For Dubrovskii, like Kliuchevskii before him, did not reflect on the content of the concept of "absolute monarchy," which beat him over the head like a club. He was unable, therefore, to object that absolut­ism and despotism and autocracy are all of them forms of "absolute monarchy," and that what is important in Ivaniana is not so much their similarity as their differences.

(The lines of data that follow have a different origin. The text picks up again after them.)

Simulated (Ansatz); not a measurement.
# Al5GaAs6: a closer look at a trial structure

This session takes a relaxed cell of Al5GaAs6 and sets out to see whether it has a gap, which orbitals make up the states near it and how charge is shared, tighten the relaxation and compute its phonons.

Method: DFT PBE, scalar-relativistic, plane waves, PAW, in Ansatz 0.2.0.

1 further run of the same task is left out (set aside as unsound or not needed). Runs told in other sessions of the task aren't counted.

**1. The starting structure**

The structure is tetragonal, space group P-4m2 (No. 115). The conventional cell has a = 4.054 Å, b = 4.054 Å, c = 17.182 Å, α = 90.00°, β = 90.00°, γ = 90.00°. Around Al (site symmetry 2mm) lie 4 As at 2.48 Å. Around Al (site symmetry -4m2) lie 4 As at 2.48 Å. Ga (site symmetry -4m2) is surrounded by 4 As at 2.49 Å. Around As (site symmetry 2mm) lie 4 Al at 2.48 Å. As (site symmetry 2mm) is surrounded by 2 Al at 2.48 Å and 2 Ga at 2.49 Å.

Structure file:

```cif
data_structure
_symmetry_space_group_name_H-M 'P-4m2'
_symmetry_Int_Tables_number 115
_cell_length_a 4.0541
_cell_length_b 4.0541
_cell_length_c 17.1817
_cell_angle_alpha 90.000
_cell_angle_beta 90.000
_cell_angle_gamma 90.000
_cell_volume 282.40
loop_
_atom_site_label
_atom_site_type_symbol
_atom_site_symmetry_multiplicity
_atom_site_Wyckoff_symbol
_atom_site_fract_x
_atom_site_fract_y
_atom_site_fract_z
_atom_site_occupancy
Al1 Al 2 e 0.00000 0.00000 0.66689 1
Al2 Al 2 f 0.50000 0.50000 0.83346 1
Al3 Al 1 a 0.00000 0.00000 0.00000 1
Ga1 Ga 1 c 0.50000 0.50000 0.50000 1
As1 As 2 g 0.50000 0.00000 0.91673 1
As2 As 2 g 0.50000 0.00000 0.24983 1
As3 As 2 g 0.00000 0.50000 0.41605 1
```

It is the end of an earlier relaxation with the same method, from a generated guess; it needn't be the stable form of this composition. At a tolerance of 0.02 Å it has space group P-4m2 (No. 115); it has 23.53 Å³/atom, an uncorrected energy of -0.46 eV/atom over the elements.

In 1956, after all of the triumphs of "genuine science," Dubrovskii found himself in the same position in which the primeval and "pre- scientific" Karamzin had found himself in 1821. And, just like Ka­ramzin, he had nothing with which to respond to his opponents but emotional protest and wounded moral feelings. His defeat was built into his methodology. Of course, this by no means diminishes what he had done: on the contrary, we must pay tribute to his courage. The apparently indestructible ice of the "militarist apologia" had indeed been cracked. By the end of the 1950s, there was no trace of it left. And if, in 1963, A. A. Zimin was able to write, in his Oprichnina of Ivan the Terrible, that "in the works of a number of [Soviet] historians, an idyllic image of Ivan IV and a prettied up representation of the Oprichnina have been given," this is indisputably to the credit of Du­brovskii. And if Zimin added: "This was facilitated to no small degree by the statements of I. V. Stalin, who praised Ivan the Terrible with­out restraint, forgetting about those innumerable calamities which the spread of serfdom in the sixteenth century brought to the peo­ple,"[229] this sounded like a mere echo of Dubrovskii, who was the first to draw attention to this strange—or so it seemed at the time—emo­tional attraction of one tyrant to another.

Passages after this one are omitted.